Numerov's method was developed by the Russian astronomer Boris Vasil'evich Numerov.

## The method

The Numerov method can be used to solve differential equations of the form

$\left({\frac {d^{2}}{dx^{2}}}+a(x)\right)y(x)=0$ The function $a(x)$ is sampled in the interval [a..b] at equidistant positions $x_{n}$ . Starting from function values at two consecutive samples $x_{n-1}$ and $x_{n}$ the remaining function values can be calculated as

$y_{n+1}={\frac {\left(2-{\frac {5h^{2}}{6}}a_{n}\right)y_{n}-\left(1+{\frac {h^{2}}{12}}a_{n-1}\right)y_{n-1}}{1+{\frac {h^{2}}{12}}a_{n+1}}}$ ### Nonlinear equations

For nonlinear equations of the form

${\frac {d^{2}}{dx^{2}}}y=f(x,y)$ the method is given by

$y_{n+1}=2y_{n}-y_{n-1}+{\tfrac {1}{12}}h^{2}(f_{n+1}+10f_{n}+f_{n-1}).$ This is an implicit linear multistep method, which reduces to the explicit method given above if f is linear in y by setting $f(x,y)=-a(x)y(x)$ . It achieves order 4 Template:Harv.

## Application

In numerical physics the method is used to find solutions of the radial Schrödinger equation for arbitrary potentials.

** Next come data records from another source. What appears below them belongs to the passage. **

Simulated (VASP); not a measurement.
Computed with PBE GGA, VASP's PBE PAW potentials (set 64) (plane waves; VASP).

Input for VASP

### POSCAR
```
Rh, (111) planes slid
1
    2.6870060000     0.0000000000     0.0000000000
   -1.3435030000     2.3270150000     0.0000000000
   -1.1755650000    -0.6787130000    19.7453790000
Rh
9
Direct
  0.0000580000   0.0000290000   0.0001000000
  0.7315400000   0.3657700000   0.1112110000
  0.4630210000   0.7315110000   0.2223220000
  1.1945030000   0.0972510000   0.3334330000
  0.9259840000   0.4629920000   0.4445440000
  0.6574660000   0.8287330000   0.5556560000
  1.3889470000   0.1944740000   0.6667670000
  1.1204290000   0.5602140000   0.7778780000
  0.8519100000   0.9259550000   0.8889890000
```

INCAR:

$\left[-{\hbar ^{2} \over 2\mu }\left({\frac {1}{r}}{\partial ^{2} \over \partial r^{2}}r-{l(l+1) \over r^{2}}\right)+V(r)\right]R(r)=ER(r)$ The above equation can be rewritten in the form

$\left[{\partial ^{2} \over \partial r^{2}}-{l(l+1) \over r^{2}}+{2\mu \over \hbar ^{2}}\left(E-V(r)\right)\right]u(r)=0$ with $u(r)=rR(r)$ . If we compare this equation with the defining equation of the Numerov method we see

$a(x)={\frac {2\mu }{\hbar ^{2}}}\left(E-V(x)\right)-{\frac {l(l+1)}{x^{2}}}$ and thus can numerically solve the radial Schrödinger equation.

## Derivation

$y(x)=y(x_{0})+(x-x_{0})y'(x_{0})+{\frac {(x-x_{0})^{2}}{2!}}y''(x_{0})+{\frac {(x-x_{0})^{3}}{3!}}y'''(x_{0})+{\frac {(x-x_{0})^{4}}{4!}}y''''(x_{0})+{\frac {(x-x_{0})^{5}}{5!}}y'''''(x_{0})+{\mathcal {O}}(h^{6})$ $y(x_{0}+h)=y(x_{0})+hy'(x_{0})+{\frac {h^{2}}{2!}}y''(x_{0})+{\frac {h^{3}}{3!}}y'''(x_{0})+{\frac {h^{4}}{4!}}y''''(x_{0})+{\frac {h^{5}}{5!}}y'''''(x_{0})+{\mathcal {O}}(h^{6})$ Computationally, this amounts taking a step forward by an amount h. If we want to take a step backwards, replace every h with -h for the equation of $y(x_{0}-h)$ :

$y(x_{0}-h)=y(x_{0})-hy'(x_{0})+{\frac {h^{2}}{2!}}y''(x_{0})-{\frac {h^{3}}{3!}}y'''(x_{0})+{\frac {h^{4}}{4!}}y''''(x_{0})-{\frac {h^{5}}{5!}}y'''''(x_{0})+{\mathcal {O}}(h^{6})$ Note that only the odd powers of h experienced a sign change. On an evenly spaced grid, the nth site on a computational grid corresponds to position $x_{n}$ if the step-size between grid points are of length $h$ (hence h should be small for the computation to be accurate). This means we have sampling points $(x_{n-1},y_{n-1})$ and $(x_{n+1},y_{n+1})$ . Taking the equations for $y_{n-1}$ and $y_{n+1}$ from continuous space to discrete space, we see that

$y_{n+1}=y(x_{n}+h)=y(x_{n})+hy'(x_{n})+{\frac {h^{2}}{2!}}y''(x_{n})+{\frac {h^{3}}{3!}}y'''(x_{n})+{\frac {h^{4}}{4!}}y''''(x_{n})+{\frac {h^{5}}{5!}}y'''''(x_{n})+{\mathcal {O}}(h^{6})$ $y_{n-1}=y(x_{n}-h)=y(x_{n})-hy'(x_{n})+{\frac {h^{2}}{2!}}y''(x_{n})-{\frac {h^{3}}{3!}}y'''(x_{n})+{\frac {h^{4}}{4!}}y''''(x_{n})-{\frac {h^{5}}{5!}}y'''''(x_{n})+{\mathcal {O}}(h^{6})$ The sum of those two equations gives

$y_{n-1}+y_{n+1}=2y_{n}+{h^{2}}y''_{n}+{\frac {h^{4}}{12}}y''''_{n}+{\mathcal {O}}(h^{6})$ We solve this equation for $y''_{n}$ and replace it by the expression $y''_{n}=-a_{n}y_{n}$ which we get from the defining differential equation.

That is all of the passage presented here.